Market may start lower on weak Asian stocks


The market may open lower tracking weak Asian stocks, the day after a strong rally helped by a coordinated central bank action to cut the cost of funds in money markets. Trading of S&P CNX Nifty futures on the Singapore stock exchange indicates a fall of 9.50 points at the opening bell.

IT stocks will be watched as the rupee surged 1.4% on Thursday and posted its largest single-session rise since May 2009, powered by hopes of dollar inflows, a day after the world's six major central banks announced co-ordinated action to help ease the euro zone crisis. The partially convertible rupee ended at 51.46/47 per dollar, after gaining as much as 51.40 -- a level last seen on November 18 -- in early trade. It had closed at 52.20/21 on Wednesday. A firm rupee adversely affects operating profit margins of IT firms as the sector derives a lion's share of revenue from exports.



Key benchmark indices gained for the second straight day to hit highest level in two weeks on Thursday, 1 December 2011 as world's six major central banks move to come together to tame a liquidity crunch for European banks by providing cheaper dollar funding boosted sentiment. The BSE Sensex was up 359.99 points or 2.23% to 16,483.45, its highest closing level since 16 November 2011

Foreign institutional investors (FIIs) bought shares worth Rs 687.26 crore on Thursday, 1 December 2011, as per the provisional data from the stock exchanges. FIIs had bought shares worth Rs 34.12 crore on Wednesday, 30 November 2011.

A government statement in parliament has dashed hopes of a relief in securities transaction tax (STT). Junior finance minister S.S. Palanimanickam, last week, said the government has no proposal to lower the securities transaction tax (STT). There has been a speculation that the government will reduce STT in Union Budget 2012-2013 in a bid to revive sagging volumes on the bourses. Palanimanickam said in a written reply to Rajya Sabha that the securities transaction tax receipts had declined by around 18% to Rs 2960 crore during the first six months in the current fiscal year from a year ago period.

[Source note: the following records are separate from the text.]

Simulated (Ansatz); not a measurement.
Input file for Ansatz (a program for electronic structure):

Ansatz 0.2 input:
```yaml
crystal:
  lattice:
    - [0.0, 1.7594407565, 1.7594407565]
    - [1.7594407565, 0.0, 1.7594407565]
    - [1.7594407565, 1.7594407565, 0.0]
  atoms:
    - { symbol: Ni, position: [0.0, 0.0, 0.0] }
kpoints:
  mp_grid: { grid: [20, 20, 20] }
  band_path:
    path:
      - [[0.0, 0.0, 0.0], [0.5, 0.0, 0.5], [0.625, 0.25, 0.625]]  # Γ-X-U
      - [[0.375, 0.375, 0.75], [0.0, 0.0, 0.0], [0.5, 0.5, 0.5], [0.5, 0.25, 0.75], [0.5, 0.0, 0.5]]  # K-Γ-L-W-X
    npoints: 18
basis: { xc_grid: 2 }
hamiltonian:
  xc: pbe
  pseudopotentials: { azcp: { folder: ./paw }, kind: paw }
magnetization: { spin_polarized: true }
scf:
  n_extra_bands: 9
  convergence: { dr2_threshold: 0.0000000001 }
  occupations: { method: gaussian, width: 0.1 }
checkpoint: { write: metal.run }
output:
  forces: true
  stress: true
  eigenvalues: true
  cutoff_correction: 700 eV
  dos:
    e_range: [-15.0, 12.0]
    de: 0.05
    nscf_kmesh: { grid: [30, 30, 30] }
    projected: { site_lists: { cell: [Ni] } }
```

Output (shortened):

The Indian economy expanded at a substantially lower rate in the second quarter of the current fiscal year as a series of rate increases by the RBI and a global slowdown hurt local demand. India's economy grew 6.9% in Q2 September 2011, in line with expectations, after expanding by 7.7% in the first quarter, government data showed on Wednesday. The manufacturing sector grew an annual 2.7% during the July-September quarter while farm output rose an annual 3.2% the data showed. India's GDP growth in the first six months of FY12 stood at 7.3% versus 8.6% in the corresponding period of the last financial year, the CSO data showed on Wednesday.

The output of the eight infrastructure industries dropped to an over six-year low of 0.1% in October, data released on Wednesday showed, suggesting further slowdown in already wobbly industrial growth. The eight infrastructure industries together have a 38% weight in the index of industrial production (IIP), which makes the infrastructure index a good leading indicator of industrial production.

India's manufacturing sector expansion slowed in November as factory output grew at its slowest pace in nearly three years although export demand should provide some cheer for factories, a survey showed on Thursday. The HSBC Markit India Manufacturing PMI fell to 51.0 from 52.0 in October, but has stayed above the 50 mark that divides growth from contraction for 32 months. The PMI was 50.4 in September.

India's merchandise exports in October rose by 10.8% to $19.87 billion, while imports during the same month climbed by 22% to $39.51 billion, data released by the Government showed on Thursday. As a result, the trade deficit for October 2011 stood at $19.64 billion versus $14.53 billion in the corresponding month a year earlier.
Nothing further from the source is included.